Make DTD loading in XmlDecoder optional
Currently, the XmlDecoder loads referenced DTDs and fails on broken links. It would be useful when automatic DTD loading becomes a configurable XmlDecoder option.
I encountered this problem as well ! Thanks.
@liowalter Hi Lionel,
I played a little bit around and can now provide a solution which works but has not the status it should have in the end (I think)
You can find the code in [1]
I had to copy and paste the complete implementation of MF core [2] because the type is declared as final.
As you can see in [1] it's really simple. Now Entities aren't handled at all - the code returns an empty string which is obviously the same as you do it right now with sed where you remove the DTD prolog.
My Idea:
- provide a configuration (e.g. a root directory with optional subdirectories) where all the possible DTDs should be put in.

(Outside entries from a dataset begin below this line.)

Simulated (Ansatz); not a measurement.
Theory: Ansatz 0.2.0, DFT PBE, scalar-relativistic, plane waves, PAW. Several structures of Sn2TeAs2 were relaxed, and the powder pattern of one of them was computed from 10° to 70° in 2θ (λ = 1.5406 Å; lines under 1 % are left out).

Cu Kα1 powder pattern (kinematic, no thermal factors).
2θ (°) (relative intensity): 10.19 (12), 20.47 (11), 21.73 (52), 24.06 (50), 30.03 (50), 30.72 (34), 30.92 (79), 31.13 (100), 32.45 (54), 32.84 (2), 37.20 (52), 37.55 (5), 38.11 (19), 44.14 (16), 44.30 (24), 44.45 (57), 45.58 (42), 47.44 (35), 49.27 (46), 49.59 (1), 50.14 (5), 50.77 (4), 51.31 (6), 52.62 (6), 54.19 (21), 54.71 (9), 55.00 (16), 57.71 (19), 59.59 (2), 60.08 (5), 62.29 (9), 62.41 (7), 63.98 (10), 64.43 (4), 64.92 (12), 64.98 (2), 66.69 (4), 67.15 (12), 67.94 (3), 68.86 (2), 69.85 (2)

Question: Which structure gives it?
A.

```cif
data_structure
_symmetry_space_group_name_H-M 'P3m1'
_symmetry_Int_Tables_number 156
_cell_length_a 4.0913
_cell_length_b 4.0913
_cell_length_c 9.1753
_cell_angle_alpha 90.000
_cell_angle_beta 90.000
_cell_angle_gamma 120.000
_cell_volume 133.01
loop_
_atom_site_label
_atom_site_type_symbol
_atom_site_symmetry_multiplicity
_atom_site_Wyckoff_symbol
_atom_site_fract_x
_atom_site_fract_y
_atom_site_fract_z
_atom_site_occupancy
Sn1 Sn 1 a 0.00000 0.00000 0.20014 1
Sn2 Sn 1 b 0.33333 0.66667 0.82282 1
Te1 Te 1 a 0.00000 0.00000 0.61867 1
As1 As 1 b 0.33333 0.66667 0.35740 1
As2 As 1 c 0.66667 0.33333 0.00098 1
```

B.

- the new type then looks up for a requested file by the parser in all the directories
- if nothing is found either an empty string is returned (as it is done now in my new implementation) or an exception will be thrown. This should be configurable as well. I think we should discuss which might be the most obvious solution.
- Once we have implemented something I would make a pull request.
I will send you the jar you have to put into the plugins directory of your repository. Then you have to start the flux script with the property -Dflux.pluginsdir=[absolute path to the plugins dir] Might be that this is done by the MF-Runner repository if it is deployed correctly (I'm not sure)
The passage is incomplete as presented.